He acknowledged that information can spread very quickly through social media, but wouldn't comment if he believes New Zealand's suppression laws are out of date.
"The internet might be one thing, fair trial rights are another, and if we want to make sure that the meticulous work of the police in putting together the case and proving it beyond reasonable doubt isn't in vain, then we want to make sure that people get fair trial rights.
"If that means a name is suppressed for whatever period of time then we've got to abide by that."
Mr Little said the accused's defence team "will be looking for every opportunity" to say their client's fair trial rights have been compromised.
"It's bad enough if an innocent person goes to jail. It's equally an injustice if a guilty person gets to walk free because the justice system has failed them."
Because New Zealand courts cannot enforce suppression internationally, Mr Little said it's up to us to make sure court rulings are abided by.
"The suppression orders handed down by the New Zealand court have to be adhered to in New Zealand. The guy at some point will face court and potentially a trial in New Zealand. We've got to do everything we can to make sure he gets fair trial rights.
"In the end if he doesn't, and he gets to walk away, that's a further injustice to the Millane family."
Police have issued a statement reminding the public that it is an offence to name someone who has been granted suppression, including writing the name on social media.
Deputy Prime Minister Winston Peters told RadioLIVE's Mark Sainsbury that Ms Millane's death is a sad time for all Kiwis.
"It's a very emotional moment when such a tragedy happens. Of course it happens to far too many families in our country, whether they're visitors or domestic."

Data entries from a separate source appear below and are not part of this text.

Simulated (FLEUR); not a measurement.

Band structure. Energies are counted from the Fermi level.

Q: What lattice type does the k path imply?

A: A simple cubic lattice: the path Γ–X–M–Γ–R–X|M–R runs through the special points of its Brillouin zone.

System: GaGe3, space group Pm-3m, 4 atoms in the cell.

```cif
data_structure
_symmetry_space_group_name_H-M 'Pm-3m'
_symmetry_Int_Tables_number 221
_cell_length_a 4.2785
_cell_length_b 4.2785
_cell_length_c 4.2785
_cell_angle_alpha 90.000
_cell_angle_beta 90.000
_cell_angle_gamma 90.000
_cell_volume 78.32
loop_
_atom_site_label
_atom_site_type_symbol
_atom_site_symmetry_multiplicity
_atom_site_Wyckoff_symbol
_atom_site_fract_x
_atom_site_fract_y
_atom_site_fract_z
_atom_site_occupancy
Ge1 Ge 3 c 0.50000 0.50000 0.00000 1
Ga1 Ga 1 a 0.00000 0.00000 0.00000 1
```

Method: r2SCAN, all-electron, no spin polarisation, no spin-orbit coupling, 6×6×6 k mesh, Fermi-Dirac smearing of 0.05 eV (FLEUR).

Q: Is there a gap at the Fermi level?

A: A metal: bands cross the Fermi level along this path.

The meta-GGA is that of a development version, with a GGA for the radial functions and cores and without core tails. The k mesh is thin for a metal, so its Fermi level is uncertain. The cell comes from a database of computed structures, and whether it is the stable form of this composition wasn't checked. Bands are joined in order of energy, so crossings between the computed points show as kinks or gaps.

He wouldn't comment when asked whether it was appropriate that the Prime Minister apologised to the Millane family on behalf of all New Zealanders during Monday's post-Cabinet press conference.
"I can't pass a judgment on that, it's just a sad time for our country."
Mr Peters said the murder, which has attracted international attention, will inevitably damage New Zealand's reputation as a safe place to visit.
"Of course it does, tourism is a very important thing, but the number one obligation of a government is the safety and security of its people. It's damaging to the New Zealand population as well."